‘Largest’ rose grower Karuturi finally brought down?

The court of Bengalore in India has started insolvency proceedings against Karuturi. This Indian company once wanted to become the largest rose producer in the world. However, it seems like this ambition has definitively come to an end now.

The court of Bengalore has prohibited the company to transfer, burden, sell or dispose any of its resources. They started the insolvency proceedings because Karuturi’s rose farm in India could no longer meet its financial obligations. There appears to be a debt of 11 million euros.

According to Indian newspaper The Hindu, India exports 100 million stems of roses to markets in the United Kingdom, West Asia, Australia, China and the Netherlands. More than half of these roses would be produced by Karuturi.

Never successful

Karuturi’s website states that they are still the largest rose grower in the world with a production acreage of 292 hectares and an annual production of 555 million stems per year. However, this information doesn’t seem accurate. Karuturi’s rose farms in Africa have never been successful. In fact, at their Ethiopian farms, the focus was shifted towards food production at an early stage.

Karuturi has also had problems with its rose farm in Kenya and the processing company in Aalsmeer.

Employees of the rose farm in Naivasha were on strike in 2012 and 2013, because of outstanding pay and poor working conditions. By the end of 2013, the chairman of the COTU union, Francis Atwoli, called upon president Uhuru Kenyatta to intervene in the interest of the employees.


In 2013, Karuturi Global LTD was found guilty of tax evasion by the Kenyan government for an amount of 20 million dollars. According to the taxation authorities (KRA), the company systematically labelled their export roses with prices that were far too low.

At the end of 2013, Karuturi said in a statement on their website that they had agreed on a settlement with the Kenyan taxation authorities (KRA) and that they ‘only had to pay 4 million dollars’.

Karuturi Limited in Naivasha went into receivership in February 2014, because of a debt of more than €4 million and the non-payment of salaries to more than 3,000 employees. The Kenyan Business Advisory Group assigned two trustees to finalise the financial affairs. They investigated, among other things, the possibility of selling the rose company. The management of Karuturi no longer had control over the assets of the company.
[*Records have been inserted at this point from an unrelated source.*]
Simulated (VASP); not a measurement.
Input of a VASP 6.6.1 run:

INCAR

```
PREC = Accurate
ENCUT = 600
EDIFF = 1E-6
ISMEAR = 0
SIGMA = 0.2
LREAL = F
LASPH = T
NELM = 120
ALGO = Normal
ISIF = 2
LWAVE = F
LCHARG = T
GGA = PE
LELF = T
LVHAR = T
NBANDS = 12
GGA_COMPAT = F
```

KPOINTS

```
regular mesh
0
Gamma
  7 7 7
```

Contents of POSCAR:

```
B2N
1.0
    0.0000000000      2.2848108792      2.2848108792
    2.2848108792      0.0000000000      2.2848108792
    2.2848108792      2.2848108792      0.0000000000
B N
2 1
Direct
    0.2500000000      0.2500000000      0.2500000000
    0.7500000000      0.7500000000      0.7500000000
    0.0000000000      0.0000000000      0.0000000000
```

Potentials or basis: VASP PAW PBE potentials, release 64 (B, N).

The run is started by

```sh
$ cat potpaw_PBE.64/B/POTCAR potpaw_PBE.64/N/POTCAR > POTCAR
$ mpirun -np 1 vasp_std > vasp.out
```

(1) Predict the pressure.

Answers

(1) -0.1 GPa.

There were problems in Aalsmeer too. Karuturi’s rose processing company located within the grounds of the Royal FloraHolland auction, was declared bankrupt on 30 September 2014.

Karuturi processed and traded their roses from Kenya and Ethiopia in Aalsmeer. There had been problems at their nurseries for a long time, though. They didn’t supply any roses for many months.

An interesting detail is that last March, investment company Phoenix Group announced they wanted to invest in the Kenyan activities of Karuturi. The investment was to cover Karuturi’s debts and breathe new life into the rose farm in Naivasha. There is still a chance that Karuturi once will fulfil its ambitions.